When we arrived at the Musée des Dinosaures in Savannakhet, I wasn’t expecting much. It warned our guide book that there were just a couple of rooms and the whole place was obviously underfunded but that it had displays from several local digs where they’d found bones from t-rexes, spinosauruses, several sauropods and even a newly-identified species found only here in Laos.
Personally, I’m fond of small museums. They often have a bit of character and can generally be relied upon to throw up some surprises as the curators struggle to fill them up. Plus you don’t risk the kind of foot-punishing, brain-numbing museum fatigue delivered by bigger places. And sure enough, the exhibits were limited to several bones from a sauropod, together with a fairy-lit outline on the wall to show how they fitted together and a dozen or so display cases of other finds, together with some unusual rocks and a meteor.I’m pretty sure it wasn’t a fragment of the meteor that wiped out the dinosaurs but, hey, who can argue with seeing a meteor.
Anyway, it was all interesting enough and with half an hour or so killed in discussing paleontology and meteors, we were ready to leave… when the curator stepped out of a doorway, somewhat like the shopkeeper from 70’s kids’ TV show Mr. Ben, and asked if we would like to see some more bones.

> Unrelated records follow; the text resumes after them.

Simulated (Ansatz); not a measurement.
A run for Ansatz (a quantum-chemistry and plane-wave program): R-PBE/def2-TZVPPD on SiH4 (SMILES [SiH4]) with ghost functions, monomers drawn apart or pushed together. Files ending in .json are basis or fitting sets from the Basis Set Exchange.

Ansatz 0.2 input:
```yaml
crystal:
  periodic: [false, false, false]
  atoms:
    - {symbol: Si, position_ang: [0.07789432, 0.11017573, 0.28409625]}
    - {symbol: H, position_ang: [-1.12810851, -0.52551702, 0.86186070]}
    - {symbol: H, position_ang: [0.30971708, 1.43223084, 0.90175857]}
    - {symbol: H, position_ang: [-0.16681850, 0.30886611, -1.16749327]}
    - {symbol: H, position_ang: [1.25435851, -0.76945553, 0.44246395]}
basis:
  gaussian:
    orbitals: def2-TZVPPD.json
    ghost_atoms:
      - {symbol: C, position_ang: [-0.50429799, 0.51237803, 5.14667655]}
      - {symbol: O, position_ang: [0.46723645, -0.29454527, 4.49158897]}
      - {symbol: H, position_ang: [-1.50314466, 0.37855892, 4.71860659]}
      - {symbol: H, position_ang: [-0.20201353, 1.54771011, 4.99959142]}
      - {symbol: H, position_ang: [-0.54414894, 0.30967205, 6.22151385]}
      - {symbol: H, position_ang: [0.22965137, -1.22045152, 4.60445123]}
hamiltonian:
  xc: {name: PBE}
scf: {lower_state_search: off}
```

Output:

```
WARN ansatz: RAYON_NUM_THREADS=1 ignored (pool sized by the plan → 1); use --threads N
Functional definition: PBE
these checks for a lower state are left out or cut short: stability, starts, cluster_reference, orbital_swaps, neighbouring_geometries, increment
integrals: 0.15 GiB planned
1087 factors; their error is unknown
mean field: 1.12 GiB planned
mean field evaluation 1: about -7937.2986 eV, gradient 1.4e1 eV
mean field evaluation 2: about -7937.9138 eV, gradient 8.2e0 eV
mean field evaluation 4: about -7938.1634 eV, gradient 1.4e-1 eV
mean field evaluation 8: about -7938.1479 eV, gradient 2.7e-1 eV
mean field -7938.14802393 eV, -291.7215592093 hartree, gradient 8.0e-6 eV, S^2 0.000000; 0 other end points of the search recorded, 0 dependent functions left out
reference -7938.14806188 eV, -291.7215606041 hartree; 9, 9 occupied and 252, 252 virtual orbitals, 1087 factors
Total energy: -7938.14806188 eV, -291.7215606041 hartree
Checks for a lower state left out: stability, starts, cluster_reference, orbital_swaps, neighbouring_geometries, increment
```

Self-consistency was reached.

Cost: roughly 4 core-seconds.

“OK,” we replied, so he opened a drawer.
“This bone from Tyrannosaurus Rex,” he said, lifting a cannon-ball sized lump out of the drawer. “You want to hold?”
And that was it. I had in my hands a real T-Rex bone. Not a plaster-cast replica. The real thing.
I couldn’t believe it. A 65-million plus year old relic of another aeon. In my hands.
And then it got better. He took us into the back where they clean their finds and showed us more bones, letting us hold them each time. He showed us the plaster casts they were making for a Thai museum, the tools they use and the display they were putting together for their newly-identified species.
But through it all, and long after we left, it was the T-Rex bone that I kept thinking back to. The museum here may be tiny, but you don’t get experiences like this at the Natural History Museum.